Gal Ariely 2020
Are we witnessing the fall of nationalism to globalization? In his classic Nations and Nationalism Since 1780, Eric Hobsbawm argued that over the course of time nationalism would no longer be a vital political program and the world would become ‘largely supranational’ (1992, 191). Or do we take Anthony Smith’s conclusion in Nation and Nationalism in the Global Era (1995) that such predictions are too optimistic and that supranational identities will not replace national culture any time soon? Hobsbawm and Smith’s writings reflect the leading approach toward globalization, which was understood to be the dominant force in the post-Cold War years of the 1990s. The rise of nationalism across the world since the 1990s demonstrates that the belief in the triumph of globalization (and liberalism) was probably too optimistic; an increase in globalization processes does not imply the decline of nationalism across all the spheres – the relationship between nationalism and globalization is far more complex. This relationship is a key unresolved issue in the field and this overview looks to highlight some of its central aspects.

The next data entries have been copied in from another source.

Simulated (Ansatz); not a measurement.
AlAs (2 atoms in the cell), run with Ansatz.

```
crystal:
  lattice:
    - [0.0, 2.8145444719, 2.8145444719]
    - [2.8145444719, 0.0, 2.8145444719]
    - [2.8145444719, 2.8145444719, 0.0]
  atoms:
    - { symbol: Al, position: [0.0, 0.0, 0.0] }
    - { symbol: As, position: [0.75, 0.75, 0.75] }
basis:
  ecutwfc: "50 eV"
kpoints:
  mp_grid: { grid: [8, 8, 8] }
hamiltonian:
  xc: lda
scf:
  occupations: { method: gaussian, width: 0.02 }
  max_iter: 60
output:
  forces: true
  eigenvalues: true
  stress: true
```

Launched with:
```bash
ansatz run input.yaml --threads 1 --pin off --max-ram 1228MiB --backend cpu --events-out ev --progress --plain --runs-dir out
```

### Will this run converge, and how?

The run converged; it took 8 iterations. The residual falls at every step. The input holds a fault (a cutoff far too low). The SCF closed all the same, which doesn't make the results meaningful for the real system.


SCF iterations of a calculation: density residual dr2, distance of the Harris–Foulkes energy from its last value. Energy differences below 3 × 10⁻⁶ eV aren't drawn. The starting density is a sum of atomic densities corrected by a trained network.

Part of the challenge of addressing the relationship between nationalism and globalization is the plurality of perspectives on how to define these concepts. Is globalization separate from the process of modernization (Guillén 2001)? What is the distinction between globalization and Westernization? There is no attempt here to offer any definitive definition of globalization; rather, this overview follows the functional definition of globalization as a process of ‘increasing cross-border flows of goods, services, money, people, information, and culture’ (Held et al. 1999, 16) that promotes international interconnectedness. According to this definition, globalization constitutes a puzzling process of contradictory effects on many aspects of politics and society due to its multifaceted nature. It should thus be understood as a process or a set of processes which do not follow linear logic or have equal impact on societies across the world.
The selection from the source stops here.